Pipeline 3: Auto-Deploy After Merge

Once a knowledge PR is squash-merged into the bot repo's master branch, a deploy workflow kicks off automatically:

# .github/workflows/deploy.yml (in bot repo)
name: Deploy to Cloud Run

on:
  push:
    branches: [master]

jobs:
  deploy:
    runs-on: ubuntu-latest
    permissions:
      contents: read
      id-token: write

    steps:
      - name: Checkout
        uses: actions/checkout@v4

      - name: Authenticate to GCP
        uses: google-github-actions/auth@v2
        with:
          workload_identity_provider: ${{ vars.WIF_PROVIDER }}
          service_account: ${{ vars.DEPLOY_SA }}

      - name: Set up Cloud SDK
        uses: google-github-actions/setup-gcloud@v2

      - name: Build and push container
        run: |
          gcloud builds submit \
            --tag europe-west3-docker.pkg.dev/$PROJECT/bot/slack-bot:${{ github.sha }} \
            --timeout=600 \
            2>&1 | tee /tmp/build.log

          # Cloud Build may exit non-zero due to VPC Service Controls
          # log streaming errors, even when the build succeeds.
          # Check the actual build status instead of trusting the exit code.
          BUILD_ID=$(grep -oP 'BUILD_ID: \K[a-f0-9-]+' /tmp/build.log || true)
          if [ -n "$BUILD_ID" ]; then
            STATUS=$(gcloud builds describe "$BUILD_ID" \
              --format='value(status)' 2>/dev/null || echo "UNKNOWN")
            if [ "$STATUS" = "SUCCESS" ]; then
              echo "Build succeeded (despite non-zero exit from log streaming)"
            else
              echo "Build status: $STATUS"
              exit 1
            fi
          fi

      - name: Deploy to Cloud Run
        uses: google-github-actions/deploy-cloudrun@v2
        with:
          service: slack-bot
          region: europe-west3
          image: europe-west3-docker.pkg.dev/${{ vars.PROJECT }}/bot/slack-bot:${{ github.sha }}

The Cloud Build Exit Code Problem

This one cost me an hour of debugging. gcloud builds submit streams build logs in real time. When VPC Service Controls are enabled on the project, the log streaming connection sometimes gets interrupted — and gcloud translates this into a non-zero exit code, even though the build itself completed successfully.

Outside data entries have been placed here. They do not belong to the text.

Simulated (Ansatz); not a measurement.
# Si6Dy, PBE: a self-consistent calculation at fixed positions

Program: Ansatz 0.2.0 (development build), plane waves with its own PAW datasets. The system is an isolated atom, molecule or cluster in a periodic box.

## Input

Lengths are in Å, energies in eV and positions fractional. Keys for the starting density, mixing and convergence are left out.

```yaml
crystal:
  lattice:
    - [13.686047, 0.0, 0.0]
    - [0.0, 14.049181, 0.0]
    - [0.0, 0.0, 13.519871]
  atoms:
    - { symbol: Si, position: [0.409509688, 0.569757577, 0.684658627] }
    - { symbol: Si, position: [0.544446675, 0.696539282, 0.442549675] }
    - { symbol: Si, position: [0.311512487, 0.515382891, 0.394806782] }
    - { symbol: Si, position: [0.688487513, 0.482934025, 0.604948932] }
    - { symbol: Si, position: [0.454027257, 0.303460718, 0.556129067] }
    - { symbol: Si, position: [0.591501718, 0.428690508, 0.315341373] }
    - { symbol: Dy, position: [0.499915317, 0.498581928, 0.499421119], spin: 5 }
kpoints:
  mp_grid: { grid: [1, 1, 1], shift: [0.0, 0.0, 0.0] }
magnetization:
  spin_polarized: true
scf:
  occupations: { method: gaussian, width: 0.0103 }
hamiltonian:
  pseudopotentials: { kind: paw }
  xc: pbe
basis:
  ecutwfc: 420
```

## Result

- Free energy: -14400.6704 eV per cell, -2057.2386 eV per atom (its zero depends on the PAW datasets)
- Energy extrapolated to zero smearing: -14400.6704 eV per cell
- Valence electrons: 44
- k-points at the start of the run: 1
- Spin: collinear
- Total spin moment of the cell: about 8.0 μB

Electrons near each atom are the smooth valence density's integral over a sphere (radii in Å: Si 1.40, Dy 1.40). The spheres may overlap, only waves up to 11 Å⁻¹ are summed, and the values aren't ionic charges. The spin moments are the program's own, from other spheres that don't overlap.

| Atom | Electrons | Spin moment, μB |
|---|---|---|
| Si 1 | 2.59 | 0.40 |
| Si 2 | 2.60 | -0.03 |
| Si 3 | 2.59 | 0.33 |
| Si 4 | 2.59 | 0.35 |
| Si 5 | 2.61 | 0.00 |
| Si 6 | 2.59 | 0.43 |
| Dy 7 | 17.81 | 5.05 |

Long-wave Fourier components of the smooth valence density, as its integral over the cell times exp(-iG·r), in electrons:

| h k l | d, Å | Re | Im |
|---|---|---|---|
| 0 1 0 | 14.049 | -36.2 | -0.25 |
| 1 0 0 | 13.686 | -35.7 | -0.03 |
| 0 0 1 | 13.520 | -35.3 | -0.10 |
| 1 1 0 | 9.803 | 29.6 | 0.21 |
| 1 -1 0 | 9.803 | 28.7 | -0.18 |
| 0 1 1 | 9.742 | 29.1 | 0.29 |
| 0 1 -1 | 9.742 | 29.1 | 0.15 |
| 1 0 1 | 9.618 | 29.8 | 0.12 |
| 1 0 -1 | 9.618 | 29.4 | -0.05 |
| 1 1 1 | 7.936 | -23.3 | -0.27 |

The fix is to not trust the exit code of gcloud builds submit. Instead, capture the build ID from the output and explicitly check the build status with gcloud builds describe. If the status is SUCCESS, proceed. This pattern is ugly but reliable:

# Don't do this:
gcloud builds submit --tag $IMAGE || exit 1

# Do this instead:
gcloud builds submit --tag $IMAGE 2>&1 | tee /tmp/build.log || true
BUILD_ID=$(grep -oP 'BUILD_ID: \K[a-f0-9-]+' /tmp/build.log)
STATUS=$(gcloud builds describe "$BUILD_ID" --format='value(status)')
if [ "$STATUS" != "SUCCESS" ]; then
    echo "Build failed with status: $STATUS"
    exit 1
fi

The Section Replacement Script

Both pipelines use a shared script to replace a specific section in knowledge.md. This keeps the rest of the file (manually written business rules, query patterns) untouched:

# scripts/update_knowledge_section.py
"""
Replace a named section in a markdown file with new content.
Sections are delimited by ## headings.
"""
import argparse
import re

def update_section(knowledge_path, section_name, content_path):
    with open(knowledge_path) as f:
        original = f.read()

    with open(content_path) as f:
        new_content = f.read().strip()

    # Pattern: from "## Section Name" to the next "## " or end of file
    pattern = re.compile(
        rf'(## {re.escape(section_name)}\n)(.*?)(?=\n## |\Z)',
        re.DOTALL,
    )

    if pattern.search(original):
        updated = pattern.sub(rf'\1{new_content}\n', original)
    else:
        # Section doesn't exist yet — append it
        updated = original.rstrip() + f'\n\n## {section_name}\n{new_content}\n'

    with open(knowledge_path, 'w') as f:
        f.write(updated)

    print(f"Updated section '{section_name}' in {knowledge_path}")

if __name__ == "__main__":
    parser = argparse.ArgumentParser()
    parser.add_argument("--knowledge-file", required=True)
    parser.add_argument("--section", required=True)
    parser.add_argument("--content", required=True)
    args = parser.parse_args()
    update_section(args.knowledge_file, args.section, args.content)

End-to-End Flow

Here's how it all connects:

Developer merges a BI model change (e.g., adds a new measure) to the BI repo's master branch
GitHub Action in BI repo generates a knowledge snippet and creates a PR in the bot repo
Auto-merge workflow in the bot repo validates the knowledge file and squash-merges the PR
The merge triggers the deploy workflow, which builds a new container and deploys to Cloud Run
The bot is now live with updated knowledge — typically within 5-8 minutes of the original merge

The same flow applies to dbt schema changes, just through a different trigger workflow.

Lessons Learned

Cross-repo PRs need a Personal Access Token (PAT) with repo scope. The default GITHUB_TOKEN can only access the current repo. Store the PAT as a repo secret and use it for the actions/checkout and create-pull-request steps.
Use delete-branch: true on auto-PRs. Without it, the branch accumulates stale state. With it, each PR starts fresh from the latest master.
Validate before auto-merging. Even automated changes can break things. The validation step (checking required sections, minimum file size) catches truncation bugs and script errors before they reach production.
Don't trust gcloud builds submit exit codes. VPC Service Controls can cause false failures. Always verify the actual build status via the API.
Squash-merge auto-PRs. This keeps the bot repo's git history clean — one commit per sync, not a chain of automated commits.

The entire pipeline runs hands-free. BI model changes, dbt schema changes, and bot deployments are all connected. The bot's knowledge stays current, and nobody has to remember to copy files between repos.